Many teams want to backup large datasets directly to S3 Glacier or Glacier Deep Archive for a low-cost DR strategy. The first consideration for doing this is to use aws s3 sync
or rclone
to do this. While this approach could work, it's important to understand the drawbacks.
Specifically, the cost of PUT operations and metadata overhead. The cost of PUT operations - in other words, writes - to Glacier is more expensive than S3 standard. Each object written to Glacier also has an overhead of ~32KB in Glacier AND 8KB of metadata stored in S3. This means that if you have many small files the cost could actually be more expensive to write them to Glacier than keeping them in S3.
To give an overly simplistic and dramatic scenario, let's say you have 10,000,000 1KB files. That's ~ 10GB of files total. To write this raw to Glacier, it would cost:
10,000,000 PUT operations / ($0.05/1,000 PUT operations) = $500
10,000,000 * 8KB = 8 GB * $0.023 = $0.184 per GB-Month S3 (for metdata)

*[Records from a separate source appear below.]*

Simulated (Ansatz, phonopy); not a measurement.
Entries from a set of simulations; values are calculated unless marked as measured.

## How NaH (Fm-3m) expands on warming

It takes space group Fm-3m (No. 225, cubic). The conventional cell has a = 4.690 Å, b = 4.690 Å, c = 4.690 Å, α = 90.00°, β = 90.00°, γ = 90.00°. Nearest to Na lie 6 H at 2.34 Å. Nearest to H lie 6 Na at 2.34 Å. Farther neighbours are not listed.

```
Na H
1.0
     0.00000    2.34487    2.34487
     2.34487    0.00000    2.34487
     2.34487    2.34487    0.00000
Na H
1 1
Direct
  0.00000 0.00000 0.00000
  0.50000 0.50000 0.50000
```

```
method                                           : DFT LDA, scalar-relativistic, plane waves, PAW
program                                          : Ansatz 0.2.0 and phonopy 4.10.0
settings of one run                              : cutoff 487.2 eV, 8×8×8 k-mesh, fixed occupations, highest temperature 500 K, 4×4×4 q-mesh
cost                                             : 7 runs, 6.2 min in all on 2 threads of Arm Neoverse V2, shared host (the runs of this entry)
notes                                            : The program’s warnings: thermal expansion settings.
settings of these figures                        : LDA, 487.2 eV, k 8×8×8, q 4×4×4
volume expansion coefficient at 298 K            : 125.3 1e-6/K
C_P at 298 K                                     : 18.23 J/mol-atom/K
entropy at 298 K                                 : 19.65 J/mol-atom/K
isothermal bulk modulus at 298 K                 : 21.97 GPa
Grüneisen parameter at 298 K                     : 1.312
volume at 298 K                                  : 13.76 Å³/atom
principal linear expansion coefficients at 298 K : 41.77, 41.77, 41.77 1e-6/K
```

(10,000,000 * 1KB + 10,000,000 * 32 KB)/(1024*1024) = 33 GB * $0.004 per GB-Month for Glacier (non-DA) = $0.16 per GB-month
Even though the total size was only 10Gb, it cost $500 for the initial upload plus $0.344 per month. For comparison, cost to upload the same files to S3 would be a tenth of that and the monthly cost would be roughly $0.23. The problem is amplified if there is a high change rate with more frequent backups/syncs.
To reap the benefits of using S3 Glacier as a low-cost backup target, backups need to be sent in a way that optimizes the number of PUT operations and file sizes. Many commercial backup/archival software products address this, but what if you're looking for an open and free alternative? This is where Duplicity comes in.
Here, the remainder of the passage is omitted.